GRAPE newletter vol.7 ( Nov 25 2005)
Dear Colleagues:
This is the seventh issue of our GRAPE newsletter, a brief summary of
recent developments regarding the GRAPE special-purpose computer for
stellar dynamics. For further information: "http://www.astrogrape.org".
+----------------------- CONTENTS:-----------------------------+
| 1) Status of the GRAPE-DR Project
| 2) The GRAPE Users Group
| 3) Front-end Speedup
| 4) Progrape status report
| 5) Reports from the field: GRAPEs in Heidelberg
+--------------------------------------------------------------+
1---------1---------1---------1---------1---------1---------1---------1
STATUS OF THE GRAPE-DR PROJECT
Last year we started the development of the GRAPE-DR. You can
find a description of the basic concepts in a short paper listed
on http://arXiv.org/abs/astro-ph/0509278, under the title of
"Modified SIMD architecture suitable for single-chip implementation".
In this paper the term GRAPE-DR acquired an altogether new meaning:
Greatly Reduced Array of Processor Elements with Data Reduction.
The logical design of the processor chip was finished in August 2005,
and we are currently working on the physical design of the chip.
If everything goes well, we will receive the first chip sample in
April 2006. Currently, an FPGA prototype system is already working.

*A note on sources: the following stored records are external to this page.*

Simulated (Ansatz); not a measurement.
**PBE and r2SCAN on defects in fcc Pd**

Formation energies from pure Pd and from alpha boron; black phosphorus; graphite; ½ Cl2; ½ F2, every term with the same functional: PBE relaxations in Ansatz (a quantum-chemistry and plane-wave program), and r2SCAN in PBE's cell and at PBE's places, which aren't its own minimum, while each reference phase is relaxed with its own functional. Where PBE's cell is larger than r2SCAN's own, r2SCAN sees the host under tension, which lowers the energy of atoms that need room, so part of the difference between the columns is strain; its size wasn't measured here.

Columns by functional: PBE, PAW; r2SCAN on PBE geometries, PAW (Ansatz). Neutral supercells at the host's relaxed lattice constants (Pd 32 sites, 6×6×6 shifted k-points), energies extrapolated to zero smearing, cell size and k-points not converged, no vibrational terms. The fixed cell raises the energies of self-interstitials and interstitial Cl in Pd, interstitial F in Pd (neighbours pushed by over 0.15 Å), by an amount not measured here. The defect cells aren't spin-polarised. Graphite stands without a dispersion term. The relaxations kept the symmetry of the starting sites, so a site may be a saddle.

The GRAPE-DR chip will operate on a clock cycle of 500 MHz. It
consists of 512 processing elements, each with fully-pipelined
floating-point arithmetic units. The peak speed of a single chip
will be 500 Gflops. Unlike the previous GRAPE hardware, each
processing element is programmable. So the GRAPE-DR can be used for
applications other than the calculation of gravitational interaction.
At present, to program the GRAPE-DR, a user must write the assembly
language code for the interaction kernel. An overview of the
software system, with examples, will soon be available. In the
future, we plan to implement compilers for higher-level languages.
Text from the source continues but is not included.